Sri Aurobindo in his vision for the future of humanity explored the various possibilities and dynamics through which it could progress to towards a utopian ideal of human unity. He asked the question whether such a Human Unity was possible and under what conditions would humanity reach such an ideal that free self-determined, unfettered by internal contradictions, conflicts and clashes. His social and political thought is expressed in books like The Ideal of Human Unity, The Human Cycle and War and Self Determination first published in the period between 1916- 1920.

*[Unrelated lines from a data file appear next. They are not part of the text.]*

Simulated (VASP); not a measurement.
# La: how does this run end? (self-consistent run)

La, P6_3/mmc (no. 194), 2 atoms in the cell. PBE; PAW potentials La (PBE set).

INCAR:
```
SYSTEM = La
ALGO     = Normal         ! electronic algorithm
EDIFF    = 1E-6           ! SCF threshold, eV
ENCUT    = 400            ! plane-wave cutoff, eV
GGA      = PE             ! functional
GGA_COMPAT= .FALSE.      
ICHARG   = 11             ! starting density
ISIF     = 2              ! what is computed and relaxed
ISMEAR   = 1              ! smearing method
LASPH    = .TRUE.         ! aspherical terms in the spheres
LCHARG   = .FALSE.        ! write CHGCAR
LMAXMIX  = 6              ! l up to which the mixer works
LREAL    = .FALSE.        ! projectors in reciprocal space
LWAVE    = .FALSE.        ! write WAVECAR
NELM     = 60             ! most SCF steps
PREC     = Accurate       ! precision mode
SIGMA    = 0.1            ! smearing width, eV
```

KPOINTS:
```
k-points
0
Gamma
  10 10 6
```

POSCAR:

The Turn Towards Unity: The Necessity and Dangers
According to Sri Aurobindo, the need for Human Unity is the deepest spiritual needs which makes it almost a future necessity and yet the way to it is fraught by many dangers given the complexity of the present nature of humanity. He states:
“While it is possible to construct a precarious and quite mechanical unity by political and administrative means, the unity of the human race, even if achieved, can only be secured
and can only be made real if the religion of humanity, which is at present the highest active ideal of mankind, spiritualises itself and becomes the general inner law of human life. The outward unity may well achieve itself,—possibly, though by no means certainly, in a measurable time,—because that is the inevitable final trend of the working of Nature in human society which makes for larger and yet larger aggregations and cannot fail to arrive at a total aggregation of mankind in a closer international system”. (Sri Aurobindo, 1997, p.571)
According to him a mere outward unity- mechanical or administrative will never be sufficient in creating the ‘Ideal’ if the nature of Humankind is given to politics of domination, repression, competition and clash. The intention of Nature is to take up and perfect all these regressive movements and she will not rest till the inner basis for a true Unity is perfected.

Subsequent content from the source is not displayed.